Thursday, December 14, 2006 Covington: The week that was By Gary Covington Looking In
THERE'S a big new Mercury drugstore opened near the Buhangin crossing. Two thoughts occurred to me; (1), did they stock anything different from the other 500 drugstores around Buhangin and (2), the prime highway site must have cost an arm and a leg, how will the store return the outlay.
The answer to (1) is no. The same old stuff except in bright new surroundings. The answer to (2)? By charging big prices. One of those little cans of 555 sardines (plain in oil), which costs around P10 everywhere else, will set you back P16 at Buhangin's Mercury drugstore. That's a 60 percent markup on the usual store price. The word "profiteering" comes to mind. If I were you fellow Buhangians, I'd shop at your local druggy, Mercury's prices are off the chart.
On Monday there was a column of views culled from the Sun.Star's website concerning those boosted hotel prices up in Cebu. Some e-mailers were content to comment on the topic -- for and against -- but others, quite a few others, saw it as yet another reason why tourists of all classes avoid the Philippines and instead visit our neighbors.
I can chip in ten centavo's worth here because quite recently I was talking to a tourist from Thailand. He was an American, retired early, who lived there. Nor was he the usual if-it's-Tuesday-then-this-must-be-Baguio sort of traveler; instead settling in a place for a couple of months by long-staying at a hotel or renting a furnished apartment.
Naturally he asked me this and that about the Philippines, I quizzed him on Thailand and finally, inevitably, I asked him what he thought about our archipelago.
He didn't mince words. "Your people are so dirty." he said, "Not in their personal hygiene but in the way they treat their surroundings, even their homes. Trash of any description - from a candy wrapper to a junked auto - is just thrown down. On the road, the sidewalk, a vacant lot." He'd seen subdivisions, which looked "part bombsite and part junkyard. Guys work on their vehicles in the road and then drive off leaving the remains - used filters, old oil, worn out parts - just sitting there."
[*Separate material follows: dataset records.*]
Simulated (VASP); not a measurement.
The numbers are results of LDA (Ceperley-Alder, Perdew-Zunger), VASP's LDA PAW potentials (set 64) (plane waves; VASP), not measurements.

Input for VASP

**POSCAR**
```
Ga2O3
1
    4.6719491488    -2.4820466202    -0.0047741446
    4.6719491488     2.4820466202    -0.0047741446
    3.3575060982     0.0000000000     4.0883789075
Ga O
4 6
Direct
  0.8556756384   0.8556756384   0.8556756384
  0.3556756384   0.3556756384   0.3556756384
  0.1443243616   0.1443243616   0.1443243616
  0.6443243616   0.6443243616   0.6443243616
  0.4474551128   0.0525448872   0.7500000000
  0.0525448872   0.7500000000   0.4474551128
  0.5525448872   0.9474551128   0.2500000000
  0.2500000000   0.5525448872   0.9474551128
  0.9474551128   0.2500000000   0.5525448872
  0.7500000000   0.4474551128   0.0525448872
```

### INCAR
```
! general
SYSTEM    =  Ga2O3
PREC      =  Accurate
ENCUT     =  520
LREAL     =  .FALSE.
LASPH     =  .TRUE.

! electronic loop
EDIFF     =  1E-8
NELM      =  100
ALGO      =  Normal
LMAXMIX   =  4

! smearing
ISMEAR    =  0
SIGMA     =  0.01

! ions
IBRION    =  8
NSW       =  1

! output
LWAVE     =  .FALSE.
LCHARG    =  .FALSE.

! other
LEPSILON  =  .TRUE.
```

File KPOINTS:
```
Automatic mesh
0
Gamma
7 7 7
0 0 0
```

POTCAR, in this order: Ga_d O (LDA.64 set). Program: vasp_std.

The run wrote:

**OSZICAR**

"And it's so loud. Everybody shouts (He'd obviously been watching The Buzz!). Music and TVs are turned up loud enough for the whole neighborhood to hear. Motorcycles and autos are fitted with ghetto-blasters - they'd be off the road in Thailand."
Touristy things? "The potential is there but there's so little visible organization. What there is seems to work on the knowing someone's principle and off the cuff, sort of spur of the moment. It's great to visit a cave full of bats (over on Samal) but why have to wait on a baking hot quay - no cafe, no toilets - for the one tiny ferry when there's three others parked on the beach?"
Lastly, and I forget which day it was, there was an intriguing item regarding Cebu's show-stopping weather where a reader asked what was the difference between a tropical depression, a storm and a typhoon?
Easy. A tropical depression is brought on by the previous evening's over-indulgence in beer, conviviality and most likely some likely ladies. A storm brews and the typhoon hits when the missis finds out.